Carrington's story was certainly provocative. Even before Strachey's fatal illness, her life verged on tragedy in a certain sense, because the soul-mate of her life happened to be a man with whom she could not share a sexual relationship. Despite that, they lived together for many years, sharing their lives as if they were lovers, sometimes sleeping in the same bed. Sometimes they shared the same men. Carrington was married to one of Strachey's lovers, for example. Carrington bedded many men, but loved only Strachey. 


Emma Thompson shows her breasts from the side on two occasions, once while undressing, once while having sex standing up.
Carrington fails the official Scoopy litmus test for a great biography, in that it is really only interesting because it is true. If you thought the film to be about fictional characters, you probably wouldn't have much reason to watch it. That failure notwithstanding, the film has many positives:
  • These people were odd and interesting, so your curiosity will be piqued by their story. Just how did they work all this out in reality?
  • The photographic composition is artistic and beautiful.
  • The dialogue is witty and literate. Strachey was a member of the famed Bloomsbury Group, the English equivalent of the Algonquin Roundtable, a group of wits and raconteurs who assembled frequently to exchange bon mots, intellectual pleasantries and literary gossip. Keynes, the famous economist, and the author Virginia Woolf were also members.
  • It is acted beautifully by Jonathan Pryce and Emma Thompson, who seem to evoke the originals flawlessly. They look exactly like them, as well. When I first saw the picture to the right, I thought it was from the film, but it is the originals!
  • It is educational, providing a painless lesson on the customs and interests of the English intelligensia between the wars
  • Some of the scenes are excellent. The one I liked best was shot from outside a mansion in which the camera followed the pairing off of many lovers, then pulled back to show Carrington sitting alone outside, just a spectator like the rest of us. There was some brilliant camerawork in that scene as well. 

DVD info from Amazon.

  • Widescreen anamorphic, 1.85:1

  • Making-of featurette

Is it a great movie? No, not in the sense that it will have broad appeal to a wide range of viewers. It is an excellent and straightforward chronological recitation of their interesting lives, so is therefore interesting in that regard. There is, however, no additional cinematic structure imposed upon the script to give the film a life of its own. It is interesting mainly because they were interesting.

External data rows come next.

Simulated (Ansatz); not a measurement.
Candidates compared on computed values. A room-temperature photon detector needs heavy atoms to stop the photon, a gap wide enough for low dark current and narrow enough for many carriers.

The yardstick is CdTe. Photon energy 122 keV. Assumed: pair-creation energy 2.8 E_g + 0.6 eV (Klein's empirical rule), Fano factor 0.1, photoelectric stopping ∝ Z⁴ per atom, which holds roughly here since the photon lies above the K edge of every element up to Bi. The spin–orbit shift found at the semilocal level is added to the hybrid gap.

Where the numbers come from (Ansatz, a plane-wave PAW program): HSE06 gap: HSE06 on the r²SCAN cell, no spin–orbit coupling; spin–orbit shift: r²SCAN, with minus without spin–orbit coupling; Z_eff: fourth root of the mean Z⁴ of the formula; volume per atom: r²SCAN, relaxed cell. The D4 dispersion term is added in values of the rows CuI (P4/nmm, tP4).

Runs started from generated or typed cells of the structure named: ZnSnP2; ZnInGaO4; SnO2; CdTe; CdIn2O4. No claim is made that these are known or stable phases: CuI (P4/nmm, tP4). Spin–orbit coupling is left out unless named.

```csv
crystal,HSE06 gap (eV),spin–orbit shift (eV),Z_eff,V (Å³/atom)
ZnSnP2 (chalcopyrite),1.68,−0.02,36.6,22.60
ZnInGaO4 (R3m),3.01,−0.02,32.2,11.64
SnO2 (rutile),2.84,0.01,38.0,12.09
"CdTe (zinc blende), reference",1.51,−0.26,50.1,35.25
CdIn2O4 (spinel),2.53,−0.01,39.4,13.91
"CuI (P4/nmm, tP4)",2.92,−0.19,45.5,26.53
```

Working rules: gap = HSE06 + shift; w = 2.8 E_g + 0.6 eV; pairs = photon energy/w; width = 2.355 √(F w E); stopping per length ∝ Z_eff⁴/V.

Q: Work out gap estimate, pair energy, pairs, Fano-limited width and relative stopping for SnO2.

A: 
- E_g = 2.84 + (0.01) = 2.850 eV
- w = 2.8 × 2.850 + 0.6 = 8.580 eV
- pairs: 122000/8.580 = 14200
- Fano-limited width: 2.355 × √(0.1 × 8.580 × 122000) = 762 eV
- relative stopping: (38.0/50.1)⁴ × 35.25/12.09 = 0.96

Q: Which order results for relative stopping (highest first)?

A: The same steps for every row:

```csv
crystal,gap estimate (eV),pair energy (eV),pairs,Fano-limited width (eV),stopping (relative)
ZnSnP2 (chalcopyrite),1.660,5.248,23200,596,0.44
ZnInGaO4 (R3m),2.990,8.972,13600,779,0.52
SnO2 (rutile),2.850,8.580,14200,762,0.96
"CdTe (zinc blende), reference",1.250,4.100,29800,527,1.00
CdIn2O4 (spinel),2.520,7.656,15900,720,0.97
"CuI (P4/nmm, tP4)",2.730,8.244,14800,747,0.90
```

It is a slow-paced film; not much happens; it is subtle, and artistic. Those are not necessarily weaknesses, but they are elements that most of you do not enjoy in a film.  If those elements do not scare you off, go for it, because it is done well. I enjoyed it.

There is, in my opinion, one weakness. Dora Carrington, as shown in the film, possesses no great wit or charm. Nor is she quite beautiful, nor overwhelmingly talented. So this biopic fails to answer the one question that I would consider central to her life story, which is "why did one of the world's most renowned literary figures love her so dearly, in a pseudo-erotic way, despite the fact that she was the wrong sex for him?" Frankly, although that seems to be the one interesting question that a biopic should answer, I still didn't know "why" when the movie ended. 

Tuna's comments in yellow:

Carrington (1995) tells the story of a platonic, but all-consuming love affair between artist Carrington (Emma Thompson), and gay writer Lytton Strachey. Throughout the course of the film, they each have many male lovers, often the same men, but they remain bound together. Both were members of the Bloomsbury Group, a gathering of British geniuses during WW I. The film is entirely fixated on the sexual antics of members of the group.

It was beautifully filmed and acted. Nevertheless, I was disappointed. In knew very little about these people before the film started, and I still know little about them. It is essentially a story of sexual exploits counterbalanced by the platonic love, but certainly doesn't have enough erotic content to carry that theme for two hours. I was completely unable to see what all of the men she paraded through her bedroom saw in her. In point of fact, the eye candy only took me so far, and I couldn't wait for it to end.

The Critics Vote

  • General consensus: three stars or more. Ebert 4/4, Berardinelli 3.5/4, 2.5/5, Maltin 3/4. 

  • was nominated for the Golden Palm at Cannes (Pryce won Best Actor)

The People Vote ...

  • With their votes ... IMDB summary: IMDb voters score it 6.6 
  • With their dollars ... arthouse distribution - grossed $3 million in the USA
IMDb guideline: 7.5 usually indicates a level of excellence, about like three and a half stars from the critics. 6.0 usually indicates lukewarm watchability, about like two and a half stars from the critics. The fives are generally not worthwhile unless they are really your kind of material, about like two stars from the critics. Films under five are generally awful even if you like that kind of film, equivalent to about one and a half stars from the critics or less, depending on just how far below five the rating is.

My own guideline: A means the movie is so good it will appeal to you even if you hate the genre. B means the movie is not good enough to win you over if you hate the genre, but is good enough to do so if you have an open mind about this type of film. C means it will only appeal to genre addicts, and has no crossover appeal. D means you'll hate it even if you like the genre. E means that you'll hate it even if you love the genre. F means that the film is not only unappealing across-the-board, but technically inept as well.

Based on this description, Scoop says, "This film is a C+. A biopic with integrity, but not much energy, and no cinematic hook. It's just a straightforward chronological recitation of the highlights, but is often interesting because they themselves were interesting. Well done, but with appeal to a very narrow target market." Tuna says, "The proper score is C+, a very well made film that you will enjoy if it is your sort of film."